San Francisco: “Everything I read is telling me about what I should be doing to grow my business online,” began Miguel as we concluded a presentation on the LinkedIn. He continued, “Tweet this, share that, like those. I get it! There is a lot of opportunity online for advisors. I just don’t want to be perceived as one of those new-age social media nerds or one of those sharks always looking for business online. Are there things that I should avoid doing?”
Even with the angst in Miguel’s voice, this was a refreshing conversation. All too often, we see advisors rush into social media with little plan. They get involved, on the hunt for prospects, and fall flat on their face.
What we stressed to Miguel is the concept of inversion. The renowned Charlie Munger, Warren Buffet’s right hand man, swears by the concept and even gave a Harvard commencement speech using the idea. He gave them a prescription for misery which included recommendations such as “Be unreliable. Do not faithfully do what you have engaged to do.” Oftentimes, when we take a look at what “not” to do, we arrive at what “to do” naturally.

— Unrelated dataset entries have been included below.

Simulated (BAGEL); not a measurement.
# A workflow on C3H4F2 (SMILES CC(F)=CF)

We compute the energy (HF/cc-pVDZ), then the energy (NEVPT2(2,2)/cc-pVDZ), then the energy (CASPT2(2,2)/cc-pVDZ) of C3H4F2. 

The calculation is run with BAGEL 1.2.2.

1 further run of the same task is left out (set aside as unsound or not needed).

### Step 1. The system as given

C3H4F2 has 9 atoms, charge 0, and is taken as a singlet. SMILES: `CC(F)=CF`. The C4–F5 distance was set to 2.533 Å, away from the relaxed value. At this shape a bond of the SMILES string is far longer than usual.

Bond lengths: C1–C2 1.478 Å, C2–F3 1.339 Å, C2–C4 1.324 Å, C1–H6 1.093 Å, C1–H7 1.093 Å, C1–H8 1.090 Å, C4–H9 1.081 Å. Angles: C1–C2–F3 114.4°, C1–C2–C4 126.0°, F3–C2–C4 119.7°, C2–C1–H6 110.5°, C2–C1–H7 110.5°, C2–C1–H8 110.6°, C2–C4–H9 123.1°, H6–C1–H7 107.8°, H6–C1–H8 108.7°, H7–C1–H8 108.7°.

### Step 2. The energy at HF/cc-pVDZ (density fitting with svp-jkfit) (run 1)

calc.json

The following are some common social media faux pas we’ve seen advisors make over the past few years. By reviewing these and inverting, we can learn from our mistakes and ensure we avoid them.
1. Pitching Your Wares
This may seem a little contradictory to the thousands of consultant blogs out there, but it’s true. Make sure you post news and other relevant information for your connections to see. Your goal is to be a resource. The last thing you want is to be “that guy” or “that gal” blatantly selling his or her services. Think of your social media presence in parallel with a cocktail party online. If you were at a real life cocktail party you wouldn’t stand up on a table and proclaim your services to be superior to your competition. Well, we hope not anyway! Instead, you would build rapport, be subtle, and look for the opportune moment to add value.
2. Dialing for Dollars
We ran into a blog the other day (we won’t mention any names) for advisors using social media which recommended cold calling your connection’s connections. We do extensive research to understand how affluent investors make major decisions, and it always comes down to word-of-mouth influence. There must be rapport-building and a credibility transfer that occurs. Cold calling connections through social networks like LinkedIn is a surefire way to start the relationship off on the wrong foot. Instead, think face-to-face introductions.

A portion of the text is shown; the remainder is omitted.